Significant clouds had been forming on the western horizon, more than we'd seen in many months and they were dark clouds. There had been a little rain at The Rock in the preceding weeks but mostly the tracks were dry now. Would it be a dry dusty and sandy journey, as we had been preparing for or would we be facing the exact opposite: wet, muddy and slippery conditions? We wanted an adventure and we weren't shy of taking on a new challenge. It seemed that if we accepted the challenge we started such a journey it was going to be a challenge indeed.

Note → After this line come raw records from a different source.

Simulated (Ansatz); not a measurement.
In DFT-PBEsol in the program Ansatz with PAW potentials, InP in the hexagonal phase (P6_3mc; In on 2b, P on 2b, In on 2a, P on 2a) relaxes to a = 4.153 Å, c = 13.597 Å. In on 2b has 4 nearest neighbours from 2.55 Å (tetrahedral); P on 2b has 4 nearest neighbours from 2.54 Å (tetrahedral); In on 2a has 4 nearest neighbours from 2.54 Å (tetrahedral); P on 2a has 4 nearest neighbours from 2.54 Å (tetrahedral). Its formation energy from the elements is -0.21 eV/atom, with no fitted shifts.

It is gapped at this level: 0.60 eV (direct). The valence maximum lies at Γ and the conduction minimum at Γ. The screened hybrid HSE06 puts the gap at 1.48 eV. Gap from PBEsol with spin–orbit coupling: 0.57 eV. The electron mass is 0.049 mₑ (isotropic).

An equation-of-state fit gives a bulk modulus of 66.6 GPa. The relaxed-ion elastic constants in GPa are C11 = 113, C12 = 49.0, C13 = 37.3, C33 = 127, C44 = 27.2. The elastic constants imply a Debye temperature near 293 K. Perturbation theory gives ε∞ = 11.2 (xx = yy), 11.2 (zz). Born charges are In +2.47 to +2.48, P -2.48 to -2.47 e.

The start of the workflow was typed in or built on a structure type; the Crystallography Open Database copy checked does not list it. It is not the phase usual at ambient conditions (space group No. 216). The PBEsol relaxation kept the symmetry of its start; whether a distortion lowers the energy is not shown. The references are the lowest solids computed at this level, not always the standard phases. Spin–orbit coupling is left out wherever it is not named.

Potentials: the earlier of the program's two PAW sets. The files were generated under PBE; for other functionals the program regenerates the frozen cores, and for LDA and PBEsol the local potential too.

After dinner we relaxed into the evening, cups of billy tea in hand. While we sat by our small but warming fire the desert sounds seemed to get louder and louder, the stars brighter and brighter but there were also dark patches in the night sky. Then without notice and by the light of the fire, something at the corner of my eye caught my attention, a flash of shiny slithering brown moving rapidly towards us. "Quick! Up with the legs,” I yelled to Dee, as a huge brown snake moved directly beneath our raised and thong-ed feet, past the fire and out into the darkness. Thongs (aka flip-flops) are standard dress code in the Northern Territory. I remember wondering, could that have been a King Brown, one of our most dangerous and deadly snakes? Most likely it was hunting a small animal of some kind and not at all interested in us. Perhaps that was also a warning for us, one indicating that we take care extra care!
In folklore a venomous snake appearing in a dream or even in real life might symbolize strengths such as assertiveness, wisdom, healing power, or even magical abilities; or it might represent weaknesses: such as destructiveness, vindictiveness and cold-heartedness. Perhaps the snake might be a totem animal for one of us? If so what might that mean? After all we'd already had many snake encounters, some of them close calls and we were to have many more in the future.
We'd had a most eventful afternoon: more precisely, we’d had a slight brush with death! Just before we headed west to the Olgas (Kata Tjuta) to find an overnight campsite we had decided to pull into the Uluru Motel for a bag of ice and as we had only to drive a few hundred meters we decided to leave our fridge running on LPG gas. Unfortunately as we pulled into the dusty car park KABOOM! There was a big explosion inside our van. It very nearly sent us through the windscreen, setting the inside rear of the van on fire. Dee jumped out even before I could pull up. She reefed open the sliding door and grabbed the fire extinguisher. The fire was extinguished rapidly and damage was only minor with some scorching here and there, and we were considerably shaken. Evidently there had been a small leak at the gas connection. The lesson was learned. DO NOT DRIVE with a gas fridge running on gas!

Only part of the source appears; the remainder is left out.